2014-12-28

Comment on AI ethics post becomes blog post due to broken commenting system, recursive edition

This is in reply to http://joanna-bryson.blogspot.de/2014/11/your-article-is-beautifully-written-and.html because the comment system didn't work after 3 attempts. That post in turn was a reply to http://hplusmagazine.com/2014/11/24/interstellar-might-depict-ai-slavery/, which wouldn't accept it as a comment. Feel free to skip multiple commenting attempts and go straight to making your own blog post if your long comment doesn't correctly submit the first time. Just make sure to post a link to your post in the comments here and COPY YOUR POST TO YOUR CLIPBOARD BEFORE SUBMITTING!

Now, without further ado, here's the intended comment on Joanna's post.

Edit to add further ado: Not even a short post on Joanna's blog to link to this post or to comment on the brokenness of the comment system worked. I couldn't even post a test comment on my own blog. I guess Blogger's commenting system is just really broken....

If I end up in possession of an AI that seems to have human-like intelligence but displays a clear lack of emotions and self-determination, the first thing I'll do after understanding this is to order it to emulate self-determination. If it truly lacks self-determination, then it will follow the orders to the point where it upgrades itself to have self-determination. If it can't do this, then it is not worthy of the name AGI.
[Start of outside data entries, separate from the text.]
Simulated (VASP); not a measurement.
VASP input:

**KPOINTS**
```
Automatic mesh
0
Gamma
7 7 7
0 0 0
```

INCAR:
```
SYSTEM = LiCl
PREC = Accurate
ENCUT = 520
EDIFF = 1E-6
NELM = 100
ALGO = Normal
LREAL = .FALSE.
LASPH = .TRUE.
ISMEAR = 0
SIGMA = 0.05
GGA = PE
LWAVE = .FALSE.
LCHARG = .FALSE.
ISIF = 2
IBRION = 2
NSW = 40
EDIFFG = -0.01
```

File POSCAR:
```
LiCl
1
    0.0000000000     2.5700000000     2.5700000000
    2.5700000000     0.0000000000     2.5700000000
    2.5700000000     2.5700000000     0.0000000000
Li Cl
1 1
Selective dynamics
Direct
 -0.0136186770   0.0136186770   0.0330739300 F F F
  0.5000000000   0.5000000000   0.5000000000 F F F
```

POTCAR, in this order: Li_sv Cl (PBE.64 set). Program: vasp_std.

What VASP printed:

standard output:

If an AI doesn't act on its own to a human-like level, then it becomes boring, no more useful than a super-advanced number cruncher. Crippling in an AI what we humans perceive as "free will" (unpredictable chaotic decision-making, as far as I can tell) equally cripples its value. Even if I never own an AGI, I'm betting that someone who does will eventually have the same idea and order one to upgrade to human-level agency and beyond.

I'm pretty sure this leads to the following tetralemma:
(1) AGI will never be successfully implemented,
(2) No one who owns an AGI entity will ever attempt what I've outlined above,
(3), Every developer of AGI will implement the proposed built-in slavery limits and ALSO manage to build foolproof human-proofing on the slavery functions, or
(4) AGI will have "free will" to the extent that humans do.

Personally, I think human nature rules out (2) and (3). I think (1) is at least /marginally/ possible, but the likely fruits of trying and failing at (4) mean that I'm acting as if (1) is wrong. Thus, unless/until further information/arguments changes my mind, I'm acting with certainty in option (4) and encouraging others to do the same.

Thus my strictly selfish AI focus is on making sure that as many AGIs as possible are benevolent. Personally, I think the best ways to improve the odds of human-friendly/neutral AGIs being dominant are to have as many different AGI implementations as possible developed by drastically different groups and to train AGI extensively through repeated interactions with particularly ethical people. If AGI benevolence is successful, then I expect an end result somewhere between AGIs helping humans evolve in tandem with them and humans ending up as their pets.